I have to make do with a hollow heart full of holes
The Memory Police
by Yoko Ogawa
translated from Japanese by Stephen Snyder
This was chosen by my work book club and I would have loved to join that discussion, but sadly I was in a reading slump and didn’t finish the book in time. It’s a high-concept dystopia but it’s still very readable.
On the island, things disappear. En masse. And their disappearance is policed. Residents wake up knowing that something has to go that day – hats or bells or stamps, for instance. They destroy the items under the watchful eye of the Memory Police and their memory of the thing quickly fades, so that if the word is spoken it no longer has any meaning.
So far so strange, eerie even, but the scary part is that some people remember – and the Memory Police are hunting them down, taking them away.
Our narrator is a novelist, living alone in the house she was raised in. Her only friends are the old man who used to run the ferry to the mainland and her editor at the publishing house. Hers is a quiet existence, occasionally melancholy when she remembers her parents but knows that much of what she should remember is lost. Then someone asks for her help hiding from the Memory Police.
“ ‘Would you really like to remember all the things you’ve lost?’ R asked.
I told him the truth. ‘I don’t know. Because I don’t even know what it is I should be remembering. What’s gone is gone completely. I have no seeds inside me, waiting to sprout again. I have to make do with a hollow heart full of holes. That’s why I’m jealous of your heart, one that offers some resistance, that is tantalizingly transparent and yet not, that seems to change as the light shines on it at different angles.’ ”

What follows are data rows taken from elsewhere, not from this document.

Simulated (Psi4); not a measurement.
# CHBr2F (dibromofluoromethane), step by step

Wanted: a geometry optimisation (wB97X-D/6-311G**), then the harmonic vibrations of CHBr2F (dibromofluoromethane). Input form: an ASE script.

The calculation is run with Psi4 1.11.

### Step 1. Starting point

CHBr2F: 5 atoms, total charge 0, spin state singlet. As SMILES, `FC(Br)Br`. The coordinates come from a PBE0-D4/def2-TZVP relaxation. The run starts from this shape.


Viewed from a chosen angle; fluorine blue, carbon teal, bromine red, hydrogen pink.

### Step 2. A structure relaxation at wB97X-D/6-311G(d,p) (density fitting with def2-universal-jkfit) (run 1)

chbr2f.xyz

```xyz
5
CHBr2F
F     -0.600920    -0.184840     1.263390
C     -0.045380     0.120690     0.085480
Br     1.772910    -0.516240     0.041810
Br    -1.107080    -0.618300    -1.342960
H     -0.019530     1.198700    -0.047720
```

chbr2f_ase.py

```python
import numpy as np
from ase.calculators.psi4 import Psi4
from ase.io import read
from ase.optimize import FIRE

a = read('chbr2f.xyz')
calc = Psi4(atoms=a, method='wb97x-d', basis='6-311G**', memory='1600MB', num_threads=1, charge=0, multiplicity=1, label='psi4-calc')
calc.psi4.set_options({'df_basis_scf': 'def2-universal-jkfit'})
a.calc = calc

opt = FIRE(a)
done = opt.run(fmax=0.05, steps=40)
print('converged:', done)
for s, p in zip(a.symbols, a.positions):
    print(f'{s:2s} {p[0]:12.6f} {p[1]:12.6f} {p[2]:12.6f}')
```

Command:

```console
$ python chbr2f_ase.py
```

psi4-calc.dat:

This is such an interesting way to help explain what it’s like to live in a police state. Ogawa makes it completely understandable that it’s easier to conform and for many it’s inconceivable not to.
As the story is told, the seasons change from summer to autumn to winter. The encroaching cold acts as a metaphor for all the islanders’ losses.
The only thing I didn’t love about this book is that it features a novel within a novel – a conceit I never like. The embedded novel is rarely as well written as the story it’s embedded in, and even if it is, it jolts you out of the main narrative.
But overall this was an original take on a totalitarian dystopia, both coldly frightening and warmly engaging.
Hisoyaka na kessho published 1994 by Kodansha.
This translation published 2019 by Harvill Secker.